Section 9. Representations and Warranties. Each Guarantor makes, for the benefit of the Beneficiaries, each of the representations and warranties made in the Credit Agreement by the Borrowers as to such Guarantor, its assets, financial condition, operations, organization, legal status, business and the Credit Documents to which it is a party.
Section 10. Covenants. Each Guarantor agrees that, so long as any part of the Guaranteed Obligations shall remain unpaid, any Letter of Credit shall be outstanding, or any Lender shall have any Commitment or any Swap Provider shall have any obligation under any Swap Agreement, such Guarantor will perform or observe, and cause its Subsidiaries to perform or observe, all of the terms, covenants and agreements that the Credit Documents state that Borrowers are to cause such Guarantor and such Subsidiaries to perform or observe.

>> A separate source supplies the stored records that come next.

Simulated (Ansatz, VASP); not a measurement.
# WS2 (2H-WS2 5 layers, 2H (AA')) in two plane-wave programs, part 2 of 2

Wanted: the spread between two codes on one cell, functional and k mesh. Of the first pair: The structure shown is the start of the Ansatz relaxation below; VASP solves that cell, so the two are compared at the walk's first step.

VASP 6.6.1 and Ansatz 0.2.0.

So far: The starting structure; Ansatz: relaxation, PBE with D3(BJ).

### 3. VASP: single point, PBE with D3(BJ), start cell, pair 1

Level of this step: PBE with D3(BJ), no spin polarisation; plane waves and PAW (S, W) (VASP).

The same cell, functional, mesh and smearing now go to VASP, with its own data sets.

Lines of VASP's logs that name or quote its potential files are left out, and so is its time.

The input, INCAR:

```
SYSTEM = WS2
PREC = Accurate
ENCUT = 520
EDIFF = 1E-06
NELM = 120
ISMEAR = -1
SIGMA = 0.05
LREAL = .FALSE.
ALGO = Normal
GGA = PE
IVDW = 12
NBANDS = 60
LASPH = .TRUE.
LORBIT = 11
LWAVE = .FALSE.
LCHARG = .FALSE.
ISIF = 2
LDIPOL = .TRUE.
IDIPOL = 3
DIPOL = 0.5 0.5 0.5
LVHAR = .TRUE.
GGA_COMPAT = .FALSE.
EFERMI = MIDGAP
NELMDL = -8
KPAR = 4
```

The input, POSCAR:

Section 11. Set Off. In addition to any other rights any Beneficiary may have under law or in equity, if any amount shall at any time be due and owing by a Guarantor to any Beneficiary under this Guaranty, such Beneficiary is authorized at any time or from time to time, without notice (any such notice being expressly waived), to set off and to appropriate and to apply any and all deposits (general or special, including but not limited to indebtedness evidenced by certificates of deposit, whether matured or unmatured) and any other indebtedness of such Beneficiary owing to a Guarantor and any other property of such Guarantor held by a Beneficiary to or for the credit or the account of such Guarantor against and on account of the Guaranteed Obligations and liabilities of such Guarantor to any Beneficiary under this Guaranty.
Section 12. Amendments and Waivers. No amendment, modification, termination or waiver of any provision of this Guaranty, and no consent to any departure by any Guarantor therefrom, shall in any event be effective without the written concurrence of the Administrative Agent and, in the case of any such amendment or modification, the Guarantors. Any such waiver or consent shall be effective only in the specific instance and for the specific purpose for which it was given.
Section 13. Rights Are Cumulative. The rights, powers and remedies given to the Beneficiaries by this Guaranty are cumulative and shall be in addition to and independent of all rights, powers and remedies given to Beneficiaries by virtue of any statute or rule of Law or in any of the Credit Documents or the Swap Agreements or any agreement between one or more Guarantors and one or more Beneficiaries or between any of the Borrowers and one or more Beneficiaries. Any forbearance or failure to exercise, and any delay by any Beneficiary in exercising, any right, power or remedy hereunder shall not impair any such right, power or remedy or be construed to be a waiver thereof, nor shall it preclude the further exercise of any such right, power or remedy.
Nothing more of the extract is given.